Hard for me to believe they still want to pull even more water out to send to St. George. The river has been over-allocated for a long time! Talk about wasting tax payer dollars!!
I'm not an advocate of the St. George pipeline (actually against it), but from what I read, the upper basin states are currently using only 70% or so of their legally allocated water, and CA is using far more than their legally allocated Colorado River water. So upper basin states should be able to utilize more water, and CA should reduce their use to be within current law.

The problem as I hear it is that CA has no plans to reduce water use, and has implied that they will lock the entire Colorado River water use subject up in court for many years while still using more than their legal amount of water if push comes to shove.

One thing seems for sure though, the river system is over-allocated, and those allocations need to be altered - but I've heard of no movement to pursue this change from the powers that be. This seems to me like it should be a HUGE focus of our state and federal government, but it isn't.
 
I'm not an advocate of the St. George pipeline (actually against it), but from what I read, the upper basin states are currently using only 70% or so of their legally allocated water, and CA is using far more than their legally allocated Colorado River water. So upper basin states should be able to utilize more water, and CA should reduce their use to be within current law.

The problem as I hear it is that CA has no plans to reduce water use, and has implied that they will lock the entire Colorado River water use subject up in court for many years while still using more than their legal amount of water if push comes to shove.

One thing seems for sure though, the river system is over-allocated, and those allocations need to be altered - but I've heard of no movement to pursue this change from the powers that be. This seems to me like it should be a HUGE focus of our state and federal government, but it isn't.

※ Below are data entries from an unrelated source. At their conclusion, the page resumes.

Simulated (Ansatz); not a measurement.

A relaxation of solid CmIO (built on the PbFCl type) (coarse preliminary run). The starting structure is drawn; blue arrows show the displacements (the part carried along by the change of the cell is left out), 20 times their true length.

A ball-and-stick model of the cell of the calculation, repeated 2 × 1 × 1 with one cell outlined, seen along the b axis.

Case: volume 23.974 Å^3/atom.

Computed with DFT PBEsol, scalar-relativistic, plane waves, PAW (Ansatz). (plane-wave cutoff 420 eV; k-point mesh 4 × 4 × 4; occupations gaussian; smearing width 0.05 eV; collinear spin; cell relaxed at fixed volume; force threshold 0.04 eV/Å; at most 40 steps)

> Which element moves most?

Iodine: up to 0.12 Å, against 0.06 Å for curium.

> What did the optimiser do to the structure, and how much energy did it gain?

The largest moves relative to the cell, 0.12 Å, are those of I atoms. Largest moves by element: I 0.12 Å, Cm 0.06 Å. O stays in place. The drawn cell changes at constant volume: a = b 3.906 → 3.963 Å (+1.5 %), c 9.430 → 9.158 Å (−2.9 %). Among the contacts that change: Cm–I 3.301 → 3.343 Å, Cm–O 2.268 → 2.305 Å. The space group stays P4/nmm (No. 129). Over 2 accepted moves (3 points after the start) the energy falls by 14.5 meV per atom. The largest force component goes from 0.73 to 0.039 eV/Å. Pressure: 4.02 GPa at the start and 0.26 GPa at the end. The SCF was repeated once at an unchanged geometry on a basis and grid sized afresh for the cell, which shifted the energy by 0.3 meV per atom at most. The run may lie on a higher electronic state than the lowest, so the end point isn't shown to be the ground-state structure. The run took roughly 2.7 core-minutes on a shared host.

Colorado and California get the same allocation. The differences in allocation is between WY, Utah, NM, AZ and NV - NV with Lake Mead on it's border actually receives the smallest allocation of the Colorado River and they purify hotel water and send it back to Mead. The first State to be cut off if Mead drops to a certain level is Arizona - one reason Arizona seriously saves as much water as possible. We pump it into California out of Lake Havasu and to Tempe and Tucson from the farthest end of Havasu.